What is Social Value?
It is increasingly becoming the norm for organisations to consider their activities in terms that go beyond the financial, taking account of the wider economic, social and environmental effects of their actions. With concern about the climate crisis growing, considering environmental impacts is more important than ever, and sustainability is no longer a buzzword but a necessity. Much of this pressure comes from consumers, with Edelman research suggesting that a huge 74% of people say that a brand’s impact on society is a reason brand trust has become more important. The term social value encompasses all of these wider impacts.
Measuring social value not only offers organisations a way to communicate the ways in which they are considering their societal impact to consumers and stakeholders, but also pushes them to change for the better. We are also seeing the concept gain credence with the government. Until recently, companies’ success in gaining work would be based largely on cost, time and quality – while the Social Value Act was introduced in 2013, the latest updates mean that as of January 2021, companies are required to demonstrate the social value delivered on contracts. The construction industry has been at the forefront of this wave, with organisations such as the Considerate Constructors Scheme and the Social Value Portal creating a structure around social value in practice long before it was a requirement.
How is it measured?
The very nature of these impacts means that they are difficult to quantify and, as such, their value can get lost. It is essential to find a reliable way of measuring and communicating them that is more meaningful than simply measuring financial outlay.
Over the last few decades, different organisations have worked to create metrics for measuring and communicating social value. Measuring is becoming increasingly standardised, with organisations and bodies creating set frameworks. It is important, however, to remember that while we can use frameworks to translate social value into a more relatable figure, social value is not objective, fixed, nor stable, but subjective, malleable and variable. Rather than letting this stand in the way of creating clear and communicable metrics, allowing for this flexibility allows us to calculate social value figures that best reflect the broad and varied impact of Building Pathways’ work.
Social Value at Building Pathways
Social enterprise is at the core of our work at Building Pathways and, as such, it is important to find ways of communicating the benefits that we provide to wider society, individuals and the economy. Over the last year, we have started to record the work we do in a different way in order to account for the social value that we create.
As a starting point, we are working with the National TOMs (Themes, Outcomes and Measures) Framework as a baseline for measuring our social value, which allows us to use proxies to assign a financial equivalent to social impact. Developed by the Social Value Portal and launched in 2017, the National TOMs was created to provide a minimum reporting standard for measuring social value. By assigning proxy figures to certain outcomes, the TOMs framework allows us to assign a tangible financial figure to the impact of creating social value. Implementing these measures is a work in progress as we aim to find a way of measuring that is rooted in reliable facts and figures and also communicates the full breadth of our impact on society.
Social value is certainly not solely about ‘money’, but these figures offer us a metric that allows us to quantify the scale and breadth of the impact of our work. This allows us to assess not only the impact we have already had, but also to create aims and goals that will guide us in our future work in order to create the maximum social value for the communities with which we work.

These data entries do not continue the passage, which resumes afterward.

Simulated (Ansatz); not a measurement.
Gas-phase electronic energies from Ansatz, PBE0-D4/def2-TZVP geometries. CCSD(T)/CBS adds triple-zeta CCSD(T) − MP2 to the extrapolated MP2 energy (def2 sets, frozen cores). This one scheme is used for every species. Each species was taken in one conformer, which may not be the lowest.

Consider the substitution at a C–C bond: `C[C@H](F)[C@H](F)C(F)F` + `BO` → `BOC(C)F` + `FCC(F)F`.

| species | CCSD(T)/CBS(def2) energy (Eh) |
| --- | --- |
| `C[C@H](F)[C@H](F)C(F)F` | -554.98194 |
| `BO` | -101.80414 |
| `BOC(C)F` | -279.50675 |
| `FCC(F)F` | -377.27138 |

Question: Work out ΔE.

To date, we estimate that we have created over £890,000 worth of social value through our work, from providing training and mentoring, to supporting people into employment. You can see the breakdown of these figures here: http://buildingpathways.org.uk/social-value/
We are just at the start of this journey and are excited to see how we can create even more social value for the communities we support and beyond. We look forward to hearing about what others are doing to grow and measure their social impact.